At 12/04/2010 11:00 AM, Blogger John Gallaher said...

Yikes. Now another anonymous organization has to fire Kent Johnson!

 
At 12/04/2010 11:04 AM, Blogger John Gallaher said...

The difference is one of power and publication. In the past, say prior to the 20th Century, publication and such was not at the hands of other poets. It was patronage, right? I think that speaks to a lot of it. Now the "patrons" are university and stand alone small presses mostly run by poets. That changes things profoundly.

 
At 12/04/2010 11:17 AM, Blogger Kent Johnson said...

So you're saying our poetical climate of caution, the generalized reluctance to openly critique, IS importantly rooted in a culture of self-serving interest? Of a deeply assimilated, esoterically ritualized obsequiousness, as I said?

Well, all the more need and urgency for satire, I'd say!

 
At 12/04/2010 11:30 AM, Blogger John Gallaher said...

Well, on the other hand, in can be as much in someone's self-interest to create satire as much as it is to avoid its creation.

 
At 12/04/2010 11:39 AM, Blogger Kent Johnson said...

Still, there's a nagging-something vis a vis your case about this historical shift of "publication and power" that should be considered:

20th century avant-garde formations, from Zurich in the teens to the East Village in the
sixties, have been largely "self-publishing," auto-dependent communities. And yet healthy cultures of satire--directed very much both outward and inward--flourished just dandy.

So again, not sure your argument is totally convincing. I would say you're leaving out the main problem: the rapid professionalization of the poetic field--its absorption, across the aesthetic spectrum, into the institutionalizing functions of the Academy. In other words, it's impolite and nigh suicidal, if you're going to have a career as a Poet, to rock the structures and hierarchies of the habitus!

 
At 12/04/2010 12:17 PM, Blogger Kent Johnson said...

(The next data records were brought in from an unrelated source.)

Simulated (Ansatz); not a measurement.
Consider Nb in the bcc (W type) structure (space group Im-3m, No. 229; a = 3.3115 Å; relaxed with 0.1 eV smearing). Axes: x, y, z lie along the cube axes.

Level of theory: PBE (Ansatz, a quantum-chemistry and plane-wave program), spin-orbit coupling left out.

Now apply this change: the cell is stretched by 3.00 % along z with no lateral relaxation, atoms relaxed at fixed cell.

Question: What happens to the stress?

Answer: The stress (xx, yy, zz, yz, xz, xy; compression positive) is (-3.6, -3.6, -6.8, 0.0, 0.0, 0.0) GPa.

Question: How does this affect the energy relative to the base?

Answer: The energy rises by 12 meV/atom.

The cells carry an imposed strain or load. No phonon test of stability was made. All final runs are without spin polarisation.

I should say, you know who did some very determined, biting, and cleansing satirical work back in the 60 and 70s? Good old Robert Bly! We could use a few more like him these days. He looks a lot more avant from here than the Silence-in-the-Snowy-Fields American Hybrid scene does, that's for sure.

 
At 12/04/2010 12:44 PM, Blogger Kent Johnson said...

Forgive me for so much activity, it's unlike me, but since we're on the topic of satire in the poetic field, some might be interested in these two reviews of the brand new _Works and Days of the feneon collective_. When the feneon collective [Unified Body] had its blog (now mysteriously vanished), Ron Silliman was actively deleting comments from various people who were writing in to praise the works there (I mention that just to offer another anecdote about the attitude towards satire within our "radical avant," I guess):

http://kulturindustrie.blogspot.com/2010/12/feneon-book.html

http://isola-di-rifiuti.blogspot.com/2010/11/works-and-days-of-feneon-collective.html

and here's a link to the just-yesterday reactivated book page (disappeared for a fortnight and a half, in an appropriately feneonesque turn of events), for those who may want to order the book:
http://www.effingpress.com/feneon-collective.htm

 
At 12/04/2010 1:18 PM, Anonymous Ryan Sampson said...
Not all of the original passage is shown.